Dany listened quietly, her face still. When he was done, she said, "What was the name of the old weaver?"
"The slave?" Grazdan shifted his weight, frowning. "She was … Elza, it might have been. Or Ella. It was six years ago she died. I have owned so many slaves, Your Grace."
"Let us say Elza. Here is our ruling. From the girls, you shall have nothing. It was Elza who taught them weaving, not you. From you, the girls shall have a new loom, the finest coin can buy. That is for forgetting the name of the old woman."

While some people will say well done dany! punish those slavers! make them pay!

This ruling shows how litle danny cares for the rights of the slavers. The man invested in the education of these women, they became his source of income and when danny arrives he not only lost his source of income but he also has to pay a new loom for not knowing a slave's name! Why is he being punished for not knowing a slave's name that died 6 years ago?

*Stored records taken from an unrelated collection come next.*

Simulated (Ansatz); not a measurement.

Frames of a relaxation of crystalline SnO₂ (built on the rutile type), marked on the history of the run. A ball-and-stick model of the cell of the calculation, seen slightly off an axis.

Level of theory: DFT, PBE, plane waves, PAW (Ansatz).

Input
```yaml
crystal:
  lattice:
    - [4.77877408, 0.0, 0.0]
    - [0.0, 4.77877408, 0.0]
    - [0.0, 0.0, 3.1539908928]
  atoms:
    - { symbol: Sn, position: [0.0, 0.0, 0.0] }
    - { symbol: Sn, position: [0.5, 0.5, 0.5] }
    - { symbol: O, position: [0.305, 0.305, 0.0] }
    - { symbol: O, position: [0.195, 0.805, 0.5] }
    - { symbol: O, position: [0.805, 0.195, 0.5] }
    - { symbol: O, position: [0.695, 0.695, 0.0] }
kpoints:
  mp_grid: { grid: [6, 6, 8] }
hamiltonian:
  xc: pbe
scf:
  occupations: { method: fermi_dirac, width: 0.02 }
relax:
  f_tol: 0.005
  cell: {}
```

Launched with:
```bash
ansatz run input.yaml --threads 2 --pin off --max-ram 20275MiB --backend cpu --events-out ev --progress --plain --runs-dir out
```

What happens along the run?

Taking into account that the man basically paid for the women's education it is logical he is seeking some kind of remuneration. while for today's standards the man's proposition is unaceptable for a city that is having such a drastic change it sounds very reasonable! If you wanted a fairer decision it would be that the weavers would pay a portion of their earnings until it reached an acceptable value that they would need to pay in order to learn their craft the normal way.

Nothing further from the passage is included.